Marcel Stoessel, Head of Oxfam in the Democratic Republic of the Congo, who just came back from the conflict zone, said: "There is nowhere that is safe in the area I visited. Villagers are being forced to flee, some for the fifth or sixth time, losing family members on the way. Women are being raped and abused. People have been looted of the few possessions they owned, and have had their houses burned to the ground—all of this is happening as we speak, but the world is looking away.
"The stories I heard are heartbreaking. A woman told me how she witnessed a brutal gang rape of a neighbor by three armed men. She thinks the victim must have died afterwards. She ran away with her children, but her husband ran in another direction. She does not know where he is."

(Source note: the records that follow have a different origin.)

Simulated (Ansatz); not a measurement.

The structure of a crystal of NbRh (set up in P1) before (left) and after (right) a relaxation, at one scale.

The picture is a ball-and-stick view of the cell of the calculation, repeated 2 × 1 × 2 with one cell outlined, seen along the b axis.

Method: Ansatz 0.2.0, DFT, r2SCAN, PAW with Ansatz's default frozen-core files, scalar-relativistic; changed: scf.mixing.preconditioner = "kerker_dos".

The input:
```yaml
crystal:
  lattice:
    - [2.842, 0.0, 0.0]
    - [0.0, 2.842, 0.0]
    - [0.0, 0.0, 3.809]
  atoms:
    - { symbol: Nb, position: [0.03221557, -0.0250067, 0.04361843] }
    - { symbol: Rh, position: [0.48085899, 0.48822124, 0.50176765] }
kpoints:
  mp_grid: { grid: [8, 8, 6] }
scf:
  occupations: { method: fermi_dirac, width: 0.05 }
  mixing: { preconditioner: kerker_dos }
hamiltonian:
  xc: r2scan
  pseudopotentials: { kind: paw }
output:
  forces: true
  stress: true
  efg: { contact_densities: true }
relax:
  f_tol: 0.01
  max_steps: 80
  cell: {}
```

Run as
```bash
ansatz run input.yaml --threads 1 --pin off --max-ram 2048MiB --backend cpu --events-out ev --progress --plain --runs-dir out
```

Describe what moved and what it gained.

At least 250,000 people have been forced to leave their homes since January. Oxfam is alarmed about the lack of protection of civilians in their home villages, but also about their safety in the towns they fled to, where armed men are also carrying out serious abuses.
There are not enough UN peacekeepers patrolling the areas affected by the new violence, leaving civilians feeling scared and vulnerable. While there are around 17,500 MONUC peacekeepers in the country, the force has very little visible presence in the areas to which people have fled.
"Communities tell us that they would like to see more peacekeepers patrolling the areas on foot, so that they feel safer," said Stoessel.
Oxfam called on MONUC to ensure that its resources are deployed in areas where they can best protect people at risk.
Oxfam this month significantly scaled up its life-saving emergency response by providing clean water, sanitation, and carrying out crucial hygiene promotion activities. Up to 150,000 additional people will benefit from this assistance.
With the military operations against the FDLR now expanding to South Kivu, Oxfam is also concerned for civilians there, with initial reports of thousands of people already fleeing in anticipation of increased violence and attacks. Oxfam has opened a new rapid response office in Bukavu, South Kivu, to be prepared for possible humanitarian fallout.
"What we have seen in North Kivu sets a terrible precedent for what may happen in South Kivu," said Stoessel. "Oxfam calls on all parties to the conflict, including the Government, to respect the life, dignity and property of civilians."